Peter Winston

While intuitively the expression One-Thing App makes sense, in reality it's not definable, in an actually useful way.

I love apps that do only one thing but do it well.

How would you even define one thing? It's kind of how philosophers of old hypothesised that there are particles so small which cannot be divided further, and they called them atoms (a tom, not divisible, or something along those lines).

Now, I'm not sure if by saying "app" he means a program specifically targeted at end users that solves some tangible problems such as sending an email, taking a photo, taking a note, etc, or if he means a program in general.

Either way, the thing he describes is what's usually called "the unix philosophy", making programs which do one thing and do them well.

Now, why doesn't the unix philosophy work in the present?

Because we generally abandoned the concept of "piping", which was crucial to a unix system when it was originally invented.

Using a unix today, such as macOS or some kind of Linux, the typical user makes little to no use of pipes (using the output of one program as an input to another, perhaps even multiple times in one command). And developers use integrated development environments, which are practically mega apps. (On the other end of the spectrum, take the Acme text editor, described by its creator as an INTEGRATING development environment.)

One thing programs practically don't exist today, in the ideal sense. A program must have some excess functionality to cover 90% of cases 90% of users have.

When my girlfriend asked me "why won't you get an iPhone, they're so much better than android phones?" I told her it's because while I can install firefox on iphone, I can't install an adblocker on it and told her that it's a stupid thing to not include as a feature in a phone. She concluded that "the problem you mentioned is probably only shared by a tiny number of people using phones" and she's right. I in fact know not of a single person from all of my friends who access the internet on their phone with an adblocker.
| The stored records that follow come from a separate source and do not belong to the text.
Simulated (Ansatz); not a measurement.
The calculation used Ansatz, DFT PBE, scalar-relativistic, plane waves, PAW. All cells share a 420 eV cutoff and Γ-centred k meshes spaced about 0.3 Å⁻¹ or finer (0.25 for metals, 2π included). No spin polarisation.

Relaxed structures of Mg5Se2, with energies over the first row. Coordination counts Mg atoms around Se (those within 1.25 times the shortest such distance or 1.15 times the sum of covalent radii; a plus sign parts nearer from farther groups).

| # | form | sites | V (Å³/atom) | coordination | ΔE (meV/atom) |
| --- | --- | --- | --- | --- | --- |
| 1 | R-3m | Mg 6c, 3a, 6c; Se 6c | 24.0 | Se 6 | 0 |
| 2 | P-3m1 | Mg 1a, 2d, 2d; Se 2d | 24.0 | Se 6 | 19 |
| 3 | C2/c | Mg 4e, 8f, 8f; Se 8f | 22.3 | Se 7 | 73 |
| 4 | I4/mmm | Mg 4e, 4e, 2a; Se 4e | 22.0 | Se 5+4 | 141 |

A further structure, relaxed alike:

And there it is, an app which does one thing and does it well, a browser for browsing the web, great. I accept that I can't install an adblocker on it, so I need an app that does one thing and does it well, an adblocker. There aren't any good ones. Well, I'll write one myself I guess, or just port it somehow to work on my phone. I'm getting tripped by all of the permission crap from android and ios? Well, now you lost me.

The idea of the one thing app without piping is ludicrous without piping, it's why apps with a lot of extra and -- for some people -- useless functions.

Piping on phones (and I'd say on all computers in general) exists at least in some forms these days; when I want to archive some files on my phone and send them via email, I select the files, share it to the archiving program, then share it to the email client, and send it. Here we see the share functionality not used simply for sharing with people, but with other programs on the device.

It's just how program design has evolved over the last few decades; the original unix assumed you would read the documentation on how to use the operating system. Then came the graphical shell on macintosh and windows computers (I'm not criticising the graphical shell, just to clarify), and opened the door for the average user to start using a computer without any prior knowledge. Learning how to pipe without reading the documentation would be a herculean task. Even the typical technical linux user who frequently touches the command line barely if ever uses pipes.

In the end, look at web browsers. What is a web browser? Is it really something for browsing the web? For viewing html documents with the added benefit of hyperlink magic?

No, a web browser is a bona fide operating system, capable of running video players, doing video conferencing, sending emails, of editing documents, playing video games, playing music, etc. etc. etc. For all of the above you needed actual computer programs which performed each of those functions.

I do believe Steve Jobs and the guys at apple had a great idea when they unveiled the first iphone, the idea of webapps, not native apps on the phone itself. But it was too early for that. Look at the relatively recent development of WebAssembly. Finally it will make the web browser a nearly full-fledged operating system, running complex programs at near-native speeds.

So we have the app that does one thing and does it well: it's the web browser, and the thing it does is practically everything.